On Tuesday, Aug. 16, Attorney General Shapiro announced that he’s leading a multistate lawsuit against Mariner Finance for widespread violations of multiple consumer protection laws. The suit alleges that Mariner Finance charged consumers for hidden add-on products that consumers either didn’t know about or didn’t agree to buy.
Consumers left Mariner Finance believing they had entered into an agreement to borrow and repay, over time, a certain amount of money. In reality, because of these hidden add-on products, Mariner added hundreds to thousands of dollars to the total amount a consumer owed. Mariner charged Pennsylvanians $19.5 million for add-ons from 2015 to 2018 and charged another $8 million in interest for these premiums in the same period.
“Mariner Finance padded its bottom line by deceiving hard-working Pennsylvanians,” said AG Shapiro. “Products consumers never asked for and often didn’t realize they’d been signed up for were tacked on to a kind of loan that we already know people struggle to pay back. These tactics are predatory and any business we find engaging in them will have to answer to my office in court.”

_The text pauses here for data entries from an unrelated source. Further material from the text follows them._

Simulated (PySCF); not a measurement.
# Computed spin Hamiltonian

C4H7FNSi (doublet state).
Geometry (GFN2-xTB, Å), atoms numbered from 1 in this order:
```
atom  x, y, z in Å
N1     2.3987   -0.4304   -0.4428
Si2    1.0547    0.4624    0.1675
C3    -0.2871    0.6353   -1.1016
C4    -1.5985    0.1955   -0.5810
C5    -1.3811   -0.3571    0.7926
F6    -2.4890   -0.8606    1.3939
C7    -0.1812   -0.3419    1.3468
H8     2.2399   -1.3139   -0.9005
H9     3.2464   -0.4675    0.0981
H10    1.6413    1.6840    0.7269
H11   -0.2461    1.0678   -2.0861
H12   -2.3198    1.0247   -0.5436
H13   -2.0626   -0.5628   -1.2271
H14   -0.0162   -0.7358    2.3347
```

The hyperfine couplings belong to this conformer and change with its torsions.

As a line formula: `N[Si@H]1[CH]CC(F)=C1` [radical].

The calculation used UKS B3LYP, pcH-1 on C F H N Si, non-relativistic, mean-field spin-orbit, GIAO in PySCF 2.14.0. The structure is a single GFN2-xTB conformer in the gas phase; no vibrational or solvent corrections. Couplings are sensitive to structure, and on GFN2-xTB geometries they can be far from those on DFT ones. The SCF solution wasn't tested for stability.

The lawsuit alleges that Mariner Finance employees either don’t mention the add-on products to consumers or blatantly misrepresent them. Mariner Finance employees also claim the products are required in order to obtain a loan when technically no such requirements exist. Some consumers were told by Mariner Finance that add-ons were free or much cheaper than they actually were, while other consumers who explicitly rejected the add-on products were charged for them anyway.
The lawsuit also alleges that Mariner Finance engages in illegal, aggressive sales tactics to extend credit to new borrowers. Mariner’s marketing heavily features the fact that consumers can visit a Mariner Financial branch and leave with a check on the same day. Mariner mails hundreds of thousands of unsolicited “live checks” to consumers.
Once consumers cash these checks, Mariner aggressively pushes them to visit a branch to refinance and take out additional debt, which typically comes with hidden add-on products, even if it’s not in the best interest of the consumer. These kinds of predatory sales practices can lead consumers into a cycle of debt that’s hard to overcome.
One Harrisburg consumer told the Attorney General’s office that a Mariner employee took her to a small room with a computer that had loan documents on it. She said, “it wasn’t until I got home that I realized my monthly payment was really high. I looked through my paperwork and realized I’d been charged for three forms of insurance I didn’t want.”
Mariner Finance is owned by a Wall Street private equity fund managed by Warburg Pincus LLC. When Warburg Pincus bought Mariner Finance, it had 57 branches in seven states. Today, just nine years later, Mariner Finance has over 480 branches in 27 states and manages over $2 billion in loans.